There is something very precious about friendships that are borne during the age of innocence; something very unpretentious and unassuming about them and if properly nurtured, these kinds of relationships can last a lifetime.
Maybe it has something to do with the fact that it is hard to 'feel superior' to someone who knew you when you did not even know how to clean your own nose properly and if by chance you have both grown and matured at the same pace - there's a richness to be found in numerous childhood memories that only serve to strengthen the bond.
For a child, having someone in your corner during the turbulent growing up years is a God sent indeed. As is well known, children tend to be quite ruthless with each other and those children who are not capable of forming their own alliances are often relegated to the ranks of boredom and are more often than not seen as misfits. This is normally a very lonely, unhealthy existence for any child.
It is therefore very important for parents to encourage their children to make friends with their peers. This is beneficial to the child because the process of establishing these alliances makes him/her acquire a sense of self importance.
This happens as the child ventures out of the home in a bid to form an identity that is totally separate from the parents, it is pretty rewarding to them when they find acceptance from their equals.
The parent's role in this entire process varies depending on the child's age and will continue changing as the child grows. In the formative years of a child's life, the parent's role should be one of enablement; the parents need to recognise this as a natural process.
This is a psychological task that requires the child to separate - though not entirely - from their primary care giver and mingle with other people. The parent should therefore not keep their child under lock and key, rather allow them to go out and play.
As the child matures and approaches the pre-puberty ages, issues like sleepovers become a common request and parents therefore need to take on a more supervisory role.
With each developmental stage, a child is exposed to new social environments that they are required to successfully navigate if they are to thrive.
A parent should not attempt to shield their child from this, rather they should aim to always be one step ahead. Establishing and setting necessary limits to aid the child along and stepping in only when need be."
During the turbulent teenage years, the need for friendships is at its peak and most teens will do anything to form friendships which most times are indicative of a child's popularity.
At this stage, a parent's role is still supervisory but now takes on a guidance angle; the parents begin to mould their child towards being a young adult.

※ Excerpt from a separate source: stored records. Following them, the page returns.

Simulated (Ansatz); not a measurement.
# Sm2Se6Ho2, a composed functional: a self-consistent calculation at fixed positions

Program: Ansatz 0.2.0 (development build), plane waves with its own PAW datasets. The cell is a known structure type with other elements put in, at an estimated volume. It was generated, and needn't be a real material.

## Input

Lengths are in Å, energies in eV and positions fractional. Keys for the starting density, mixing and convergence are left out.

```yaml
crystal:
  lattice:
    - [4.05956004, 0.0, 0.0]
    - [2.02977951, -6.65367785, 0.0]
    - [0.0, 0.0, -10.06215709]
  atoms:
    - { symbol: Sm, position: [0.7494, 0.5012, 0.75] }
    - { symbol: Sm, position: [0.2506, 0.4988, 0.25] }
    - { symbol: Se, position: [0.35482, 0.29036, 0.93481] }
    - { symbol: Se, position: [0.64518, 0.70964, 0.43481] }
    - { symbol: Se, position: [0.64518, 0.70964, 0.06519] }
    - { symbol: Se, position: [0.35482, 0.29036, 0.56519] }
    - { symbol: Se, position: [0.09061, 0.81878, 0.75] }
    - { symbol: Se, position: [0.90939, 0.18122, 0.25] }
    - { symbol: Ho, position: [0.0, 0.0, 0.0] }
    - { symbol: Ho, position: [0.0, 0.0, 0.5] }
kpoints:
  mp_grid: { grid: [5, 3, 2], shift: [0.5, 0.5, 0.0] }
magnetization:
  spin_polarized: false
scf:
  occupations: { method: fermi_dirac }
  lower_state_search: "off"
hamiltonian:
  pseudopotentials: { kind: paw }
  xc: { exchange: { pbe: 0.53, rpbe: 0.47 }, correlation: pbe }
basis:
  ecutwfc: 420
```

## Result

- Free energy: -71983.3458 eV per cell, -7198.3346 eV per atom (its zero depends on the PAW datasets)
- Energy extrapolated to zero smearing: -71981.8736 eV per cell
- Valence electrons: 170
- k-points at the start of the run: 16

This is necessary because as one approaches their young adult years, it is important to have outgrown fear and a general mistrust of people.
These are lessons leant as one relates with peers during their teens which helps to re-enforce a sense of self-confidence, competence and independence.
At this stage, a parent who observes something wrong with their child's friend should take the time to point out the wrongs to their child as opposed to issuing a 'persona non-grata' rule without explanation.
Though normally an unpleasant scenario, the experience will teach your teen how to identify certain traits in people which in the long run better equips them for adulthood.
A parent's job is never totally done but one of the key responsibilities is to raise up children able to stand on their own two feet as individuals.
The process and formation of childhood friendships is one of the best ways that nature has provided for this to happen and parents need to as much as possible be supportive of their children in this.